Highlights from the AAAS: Food allergies, superheroes, electric cars and Opie


8 Responses to “Highlights from the AAAS: Food allergies, superheroes, electric cars and Opie”

  1. JLVernon says:

    Nice recap, Maggie. Now that I know more about Boing Boing, I feel that I should check in more often.

  2. Sagepixie says:

    The reason parents delay giving children things they could be allergic to, the kind of thing that could make your throat swell and constrict your airway, is because the younger/smaller you are when that happens the LESS time you have to get to the emergency room before you are dead. By the time you are five you will probably live the 8minutes it takes for the ambulance to get to you. A 2yr old doesn’t have that long.

  3. Anonymous says:

    don’t get the whole car battery thing.
    suppose you only need to charge your car at off-peak hours, in the cheap.
    presumably, you do it so you can drive your car by day?
    how exactly are you gonna have enough charge left to sell back?
    suppose you don’t really drive that often – you still need to have a high enough charge to take the car out when you need to, no? if you sell it all back during peak hours, your battery is dead till night.
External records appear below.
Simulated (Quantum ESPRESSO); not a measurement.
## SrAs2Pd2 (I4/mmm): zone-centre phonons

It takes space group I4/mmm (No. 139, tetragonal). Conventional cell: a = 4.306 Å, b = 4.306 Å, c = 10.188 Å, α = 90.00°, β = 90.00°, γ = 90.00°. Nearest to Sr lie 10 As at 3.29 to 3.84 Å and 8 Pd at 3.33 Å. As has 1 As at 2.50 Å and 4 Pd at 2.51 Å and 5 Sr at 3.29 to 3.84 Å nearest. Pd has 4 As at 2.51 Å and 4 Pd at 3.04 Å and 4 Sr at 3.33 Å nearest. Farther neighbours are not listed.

    what’s the point? if helping manage the grid is really so economical, why not just buy a bigass battery pack and and plug it in? that way you can get the maximum benefit without all that annoying need-to-drive-car stuff.

    • AnthonyC says:

      First off: Why is the photo in black an white? AFAIK, Happy Days was always in color.

      And @Anon #6: No one is suggesting you let the grid completely deplete the battery of an all-electric car. That’s dumb, as you clearly understand.

      Rather, say you drive a LEAF. It has a good-but-modest 100 mile range. Suppose your regular commute is 30 miles. That means on most days, more than half of your battery’s capacity goes unused. So suppose you could say to your utility and car: “At night, charge enough to make sure I have 50% charge or more by morning. Beyond that, feel free to pay me to help you manage the grid. When I plug in at work (if I have that option), make sure I still have at least 25% charge by 5 pm.” Then you get everything you need out of the car, and the grid pays you for unused, spare capacity.

      If batteries were cheap, the utilities would do just what you suggest, buying big battery packs of their own. But batteries are costly. The vehicle-to-grid concept makes sense because most people will buy electric cars with a maximum range (re: battery capacity) they find acceptable for the longest trips they expect to take; on most days they will not be using all of that charge. So rather than let the spare capacity go to waste, they lease it out to utilities who can profit from it with no money down.

  4. nixiebunny says:

    Sure, you can make a jukebox turn on just by hitting it. But it has to be modified a bit.

    I would not be surprised to find out that there are Fonzie impersonators with rigged jukeboxes who do this at corporate parties just for yucks.

  5. Pipenta says:

    If I could meet Ron Howard, the hell I’d want to talk about the Fonz. I’d wanna know how the “Arrested Development” movie was coming along.

    The whole business of delaying exposure to certain foods never made sense to me, not that intuitive things are always right. But it kind of goes along with the realization that keeping kids in a sterile environment does no good for their immune systems. You gotta eat your peck of dirt, you know. The presence of chemical cleaners and food additives is problematic. Their ubiquitousness kind of mucks up the data. But by and large, being freaky and controlling with kids is unpleasant. Seems to be a bigger and bigger part of our culture though.

  6. Anonymous says:

    You mention V2G not doing any good for the car owner, but you are mistaken. First, the vehicle owner buy electricity at a low rate during the night, when it is cheapest to buy (less use = lower price, that’s why they want you to use big appliances after 7pm; creates lower demand during peak hours)

    Then, during the day, if you have charge, you sell it to the utility company that regulates your state of charge, making sure that you have a fully charged vehicle when you need it. On top of storage for smoothing out peak loads, you have this incentive for the utility company to decrease their primary generation. They must provide a minimum, and if they can store more energy, generators can be run at more efficient times/speeds/etc.

  7. Anonymous says:

    I thought the X-Men were called “underwear perverts” at Boing Boing until Marvel stops claiming an exclusive right to use the term “superhero.”